04 February 2022 News

NASA’s real-life “Don’t Look Up” programme

Sutherland ATLAS station during construction in South Africa. Credit: Willie Koorts
Sutherland ATLAS station during construction in South Africa. Credit: Willie Koorts

The NASA-funded Asteroid Terrestrial-impact Last Alert System (ATLAS) - a state-of-the-art asteroid detection system operated by the University of Hawaiʻi (UH) Institute for Astronomy (IfA) for the agency’s Planetary Defense Coordination Office (PDCO) - has reached a new milestone by becoming the first survey capable of searching the entire dark sky every 24 hours for near-Earth objects (NEOs) that could pose a future impact hazard to Earth.

Now involving four telescopes, ATLAS has expanded its reach to the southern hemisphere from the two existing northern-hemisphere telescopes on Haleakalā and Maunaloa in Hawai’i to include two additional observatories in South Africa and Chile.

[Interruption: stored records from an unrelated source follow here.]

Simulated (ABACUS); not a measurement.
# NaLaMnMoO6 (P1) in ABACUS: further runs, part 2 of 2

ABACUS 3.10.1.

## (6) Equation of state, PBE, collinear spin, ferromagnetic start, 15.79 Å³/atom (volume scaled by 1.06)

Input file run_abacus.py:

“An important part of planetary defence is finding asteroids before they find us, so if necessary, we can get them before they get us” said Kelly Fast, Near-Earth Object Observations Program Manager for NASA’s Planetary Defense Coordination Office.

“With the addition of these two telescopes, ATLAS is now capable of searching the entire dark sky every 24 hours, making it an important asset for NASA’s continuous effort to find, track, and monitor NEOs.”

UH IfA developed the first two ATLAS telescopes in Hawaiʻi under a 2013 grant from NASA’s Near-Earth Objects Observations Program, now part of NASA’s PDCO, and the two facilities on Haleakalā and Maunaloa, respectively, became fully operational in 2017.

After several years of successful operation in Hawaiʻi, IfA competed for additional NASA funds to build two more telescopes in the southern hemisphere. IfA sought partners to host these telescopes, and selected the South African Astronomical Observatory (SAAO) in South Africa (pictured during construction) and a multi-institutional collaboration in Chile. The ATLAS presence augments already substantial astronomical capability in both countries.

Each of the four ATLAS telescopes can image a swath of sky 100 times larger than the full Moon in a single exposure. The completion of the two final telescopes, which are located at Sutherland Observing Station in South Africa and El Sauce Observatory in Chile, enable ATLAS to observe the night sky when it is daytime in Hawai‘i.

To date, the ATLAS system has discovered more than 700 near-Earth asteroids and 66 comets, along with detection of 2019 MO and 2018 LA, two very small asteroids that actually impacted Earth.

The system is specially designed to detect objects that approach very close to Earth - closer than the distance to the Moon, about 240,000 miles away. On 22 January, ATLAS-Sutherland in South Africa discovered its first NEO, 2022 BK, a 100 m asteroid that poses no threat to Earth.

The addition of the new observatories to the ATLAS system comes at a time when the agency’s Planetary Defense efforts are on the rise. NASA’s Double Asteroid Redirection Test (DART) - the world’s first full-scale mission to test a technology for defending Earth against potential asteroid impacts - launched last November will deflect a known asteroid, which is not a threat to Earth, to slightly change the asteroid’s motion in a way that can be accurately measured using ground-based telescopes.

Additionally, work on the agency’s Near-Earth Object Surveyor space telescope (NEO Surveyor) is underway after receiving authorization to move forward into Preliminary Design, known as Key Decision Point- B. Once complete, the infrared space telescope will expedite the agency’s ability to discover and characterise most of the potentially hazardous NEOs, including those that may approach Earth from the daytime sky.